Suddenly it was dark in the workshop. But it was so sunny on Friday I didn’t even notice. I’d just flicked on the jointer, wanting to shave up a block, and the belt-driven motor groaned, burped, emitted a single grey ellipsis of electrical smoke stench and then quit. Didn’t know I shorted out the workshop and part of the house until my wife shouted from the top of the back stair, “The power’s out!”
Well, I panicked that I’d cooked my faithful old machine. I also was already unfaithfully wondering – only briefly – how much I might get in scrap for the heavy old bastard. Chastened though, mostly at the thought of a highly invasive repair, which would mean leaning heavily on the esoteric resuscitatory knowledge of my friend old George, and therefore would mean several hours of listening to his beautiful, but highly extensive stories while eating frozen apples from his trees, I went into expediency mode. I used my brain to remember deeply, hitting upon another similarly unpleasant smell memory – the time I nearly cooked my screw gun will drilling massive holes for a stair balcony in San Francisco. Same impossibly thin ellipsis, same electrical stench. I had thought my drill was a goner then, but it wasn’t, and is still going. Maybe there was hope for the jointer.

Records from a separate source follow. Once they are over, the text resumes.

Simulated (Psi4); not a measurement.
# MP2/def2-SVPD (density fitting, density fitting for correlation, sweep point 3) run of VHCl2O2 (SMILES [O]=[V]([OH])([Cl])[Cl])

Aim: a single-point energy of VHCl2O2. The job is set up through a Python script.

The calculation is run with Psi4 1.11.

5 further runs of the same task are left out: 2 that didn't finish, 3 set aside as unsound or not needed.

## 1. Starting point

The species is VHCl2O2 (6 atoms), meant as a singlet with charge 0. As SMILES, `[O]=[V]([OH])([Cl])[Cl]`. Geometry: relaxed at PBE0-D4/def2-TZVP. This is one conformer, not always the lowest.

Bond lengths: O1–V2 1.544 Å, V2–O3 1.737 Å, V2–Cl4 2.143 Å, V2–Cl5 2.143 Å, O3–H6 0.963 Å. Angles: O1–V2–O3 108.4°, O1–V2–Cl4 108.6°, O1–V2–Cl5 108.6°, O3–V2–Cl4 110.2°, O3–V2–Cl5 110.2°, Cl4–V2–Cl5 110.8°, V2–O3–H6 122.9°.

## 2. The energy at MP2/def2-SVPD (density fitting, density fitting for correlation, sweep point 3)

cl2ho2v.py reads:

So I walked the old machine from the back of the workshop out into the sun – by spinning it from foot to foot like stevedores used to roll barrels of herring across, the thing is too heavy to lift. It was near 55 degrees. Roofs were steaming. An old sodden cedar beam I had picked up from a dairy barn the other day was also steaming. The sky was blue. Chickadees were hitting the seed, the wren the suet. It’s been chilly the last few days, creeping below freezing, but the sun was out and it was time to heal and to eat, to breathe deep. For the jointer, it was time for a sunbath.
And sure enough, a couple hours later, the jointer fired right up. The job – a few bites of a stick of cedar, to get it just right to prop another block, so birdloft’s tireless, sole proprietor wouldn’t have to lean over quite so far – was over in less than a minute.
Nut of story: even if you can stand the cold in the workshop, some of your machinery might like a little warmth.